There's a lot of small details and choices that combine together to make a world feel big. Each small thing isn't enough to do it on its own, but with enough details working together the player will feel that sense of "bigness". Most of these details are rules and expectations that humans have subconsciously internalized, things that we don't necessarily think about but have taken as true.
The most common detail of "bigness" is visible size. Most areas in video games are already built larger than they would be for a real person of that size. Having buildings that are scaled larger than normal in video games contributes to a sense of grandeur. The SWTOR Jedi Temple on Tython, for example, is apparently built for giants. There's no way that normal-sized humanoids could live or operate comfortably in a space that large, but the purpose isn't a real living space, it's to convey a sense of enormity and grandeur to the players who enter that space.

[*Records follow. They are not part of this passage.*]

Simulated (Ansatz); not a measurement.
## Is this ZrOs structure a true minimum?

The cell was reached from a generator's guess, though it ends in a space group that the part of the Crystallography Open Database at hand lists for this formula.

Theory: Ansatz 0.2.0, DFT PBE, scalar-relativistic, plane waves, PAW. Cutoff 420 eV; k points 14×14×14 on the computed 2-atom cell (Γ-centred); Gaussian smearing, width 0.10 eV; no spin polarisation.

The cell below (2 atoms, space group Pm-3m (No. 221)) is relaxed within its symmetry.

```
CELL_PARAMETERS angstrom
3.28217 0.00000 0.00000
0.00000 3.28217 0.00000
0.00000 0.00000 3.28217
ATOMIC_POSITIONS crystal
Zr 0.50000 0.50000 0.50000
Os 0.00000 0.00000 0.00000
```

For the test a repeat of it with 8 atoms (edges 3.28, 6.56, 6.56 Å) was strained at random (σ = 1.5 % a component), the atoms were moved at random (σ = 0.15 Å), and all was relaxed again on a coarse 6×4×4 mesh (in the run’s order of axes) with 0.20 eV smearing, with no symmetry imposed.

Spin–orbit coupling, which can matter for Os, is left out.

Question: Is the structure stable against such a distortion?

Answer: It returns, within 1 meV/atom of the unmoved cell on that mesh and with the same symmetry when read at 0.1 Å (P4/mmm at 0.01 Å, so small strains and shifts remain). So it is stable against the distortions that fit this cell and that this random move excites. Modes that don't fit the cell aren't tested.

The amount of time it takes to navigate the area also contributes to the sense of how large a place is. If you think about traveling in real life, the metric of travel time is the most commonly used to determine how far away something is. This means that making travel time take longer actually makes something feel bigger, because our brains tell us "the longer it takes to get there means the further away it is", even if it isn't actually that far away. Look at how long it takes the player to approach the Colossus in this animation. It makes the colossus feel so much bigger because it takes so much longer to reach it.
We also often use tricks like forced perspective in certain places in order to make things feel bigger. If we have unreachable areas (e.g. cliffsides, mountain faces, etc.) that are still visible, we can use visual tricks to fool our brains into thinking things are further away or larger than they actually are. Without a reference point that can break the illusion, our minds will fill in the gaps by constructing its own consistent world view - that castle looks this big, so it must be this far away. The illusion above is only broken because we know roughly how tall a human is, so either the humans are giant or the buildings are tiny.
These various tricks (plus others that I haven't talked about) work to stitch a cohesive experience together in the player's mind. Your brain is being shown many things that have all subconsciously meant "big" to it before, so it assumes that its internal rules are still correct and the thing is big.